Shopping habits have changed, but the social function of wet markets has also changed. The market used to be a place that reflected local food culture, a place to meet neighbors and where buyers met sellers in a less structured way than in any store. All the customers and all the sellers used to be well known to one another. Walking around the wet market, chatting with neighbors and dealing with familiar vendors, perhaps over many generations, are some of the unique attributes of these markets that are soon to be lost

Although the development of cities inevitably leads to the disappearance of some economic forms, cities and societies should have the capacity to tolerate diverse lifestyles and multiple business models.

HU Gang, president of the South China Urban Research would have us believe that the trend in e-groceries is not an evil monster, but is perhaps something that urban planners do not know who to accommodate. Hu believes that it is necessary to limit the reach of Internet companies, but no one yet knows how to strike a balance between the shopkeeper and the delivery man.

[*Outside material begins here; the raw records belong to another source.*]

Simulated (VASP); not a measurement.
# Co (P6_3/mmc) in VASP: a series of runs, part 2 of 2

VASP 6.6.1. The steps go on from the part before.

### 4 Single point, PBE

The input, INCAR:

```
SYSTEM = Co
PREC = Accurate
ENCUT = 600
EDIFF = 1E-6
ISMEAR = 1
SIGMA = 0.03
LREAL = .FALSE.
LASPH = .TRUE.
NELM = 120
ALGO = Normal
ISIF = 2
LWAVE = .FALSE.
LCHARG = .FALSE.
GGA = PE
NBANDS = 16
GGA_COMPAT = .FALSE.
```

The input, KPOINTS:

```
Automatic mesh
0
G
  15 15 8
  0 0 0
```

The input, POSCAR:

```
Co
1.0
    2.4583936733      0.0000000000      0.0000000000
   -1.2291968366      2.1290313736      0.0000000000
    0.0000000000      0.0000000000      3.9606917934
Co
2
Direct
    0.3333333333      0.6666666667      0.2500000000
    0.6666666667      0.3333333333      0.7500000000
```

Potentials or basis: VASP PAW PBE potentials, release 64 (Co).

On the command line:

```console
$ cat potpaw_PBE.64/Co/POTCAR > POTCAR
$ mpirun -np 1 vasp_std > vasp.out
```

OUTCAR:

If wet markets are to survive, some kind of transformation is obviously necessary, something Hu thinks should be a matter of government policy. Some cities, including Guangzhou and Shanghai, have subsidized the renovations of a select few wet markets.

"As important to protect people's livelihoods and lifestyles. Low-profit operations should be preserved as a matter of public welfare," Hu told Jiemian News. The job of a city manager, according to Hu, is to manage a city, not to simply react to the latest Internet trend.